Naiad signs America's Cup deal
Kiwi-designed inflatables will support Oracle's racing yachts in their defence of the America's Cup.
Naiad Inflatables have signed on as an official supplier to Oracle Racing, and will build four support vessels for the defender's AC45 and AC72 yachts.
The hull designs originate from Naiad Design of New Zealand, which has designed and produced RHIBs for private, commercial, and military use for more than 30 years.
Naiad Design has a long history of producing designs for support tenders for America's Cup teams; their RHIBs have seen consistent duty as America's Cup tenders dating back to the 1992 Cup in San Diego. The hulls are built by Naiad Inflatables of Newport in Portsmouth, Rhode Island.
Because of the high speeds of the race yachts, all of the new race tenders use Naiad's proven and highly efficient stepped-hull design. These complex hull forms allow Naiad to maintain high rates of speed while retaining a deep-V shape and minimizing drag for maximum fuel efficiency.

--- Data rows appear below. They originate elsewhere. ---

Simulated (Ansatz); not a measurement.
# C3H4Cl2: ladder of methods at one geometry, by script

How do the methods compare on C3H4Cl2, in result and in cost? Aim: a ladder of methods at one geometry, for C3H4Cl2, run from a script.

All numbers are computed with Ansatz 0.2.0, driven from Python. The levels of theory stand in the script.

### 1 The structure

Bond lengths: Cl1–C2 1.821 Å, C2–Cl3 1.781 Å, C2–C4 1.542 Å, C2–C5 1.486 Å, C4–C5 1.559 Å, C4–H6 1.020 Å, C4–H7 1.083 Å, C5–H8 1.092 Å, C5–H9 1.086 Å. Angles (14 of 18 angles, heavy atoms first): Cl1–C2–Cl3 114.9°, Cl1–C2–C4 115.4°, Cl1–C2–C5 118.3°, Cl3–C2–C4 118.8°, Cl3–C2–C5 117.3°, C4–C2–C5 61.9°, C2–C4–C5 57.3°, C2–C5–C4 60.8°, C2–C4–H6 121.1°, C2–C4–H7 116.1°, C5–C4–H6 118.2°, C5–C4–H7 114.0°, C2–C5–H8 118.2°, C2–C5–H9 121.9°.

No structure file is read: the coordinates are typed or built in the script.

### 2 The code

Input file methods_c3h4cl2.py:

Oracle Racing's AC45 tenders are based on the Naiad 10-metre stepped-hull platform, designed to accommodate up to 700 HP; the two AC72 tenders a new 12.9-metre stepped-hull design developed in conjunction with US engine manufacturer, Cummins Marine Diesel. Utilizing twin Cummins QSB 5.9-liter, 480 HP marine diesels coupled to Mercury Racing's new NXT1 diesel stern-drives supplied by Cummins Northeast, these 50+ knot vessels are the core of ORACLE Racing's support fleet. The QSB drives offer the latest in American diesel technology providing outstanding fuel economy and ultra low emissions.
Designed specifically for towing and race support of the AC72s, which will be launched this summer, the Naiad RHIBs are fitted with the B&G Zeus12 MFD, combined with B&G Broadband 4G radar and structurscan, to ensure Oracle has the very latest in marine electronics technology. 4G radar was selected as it has the lower emissions than a cell phone. Zeus offers high performance, ultra-bright, robust chart plotting, and AIS interface.
These vessels also feature hydraulic bow thrusters, cuddy cabins with storage and head facilities, and seating for six crew. Crew connection points will be provided for laptops and equipment. Integrated crew communications systems and shock mitigating seating systems are being considered.
The first hull, 12901, is currently well under construction at the New England Boatworks facility in Portsmouth. It will undergo performance testing in Narragansett Bay in late May before being delivered to Oracle Racing San Francisco.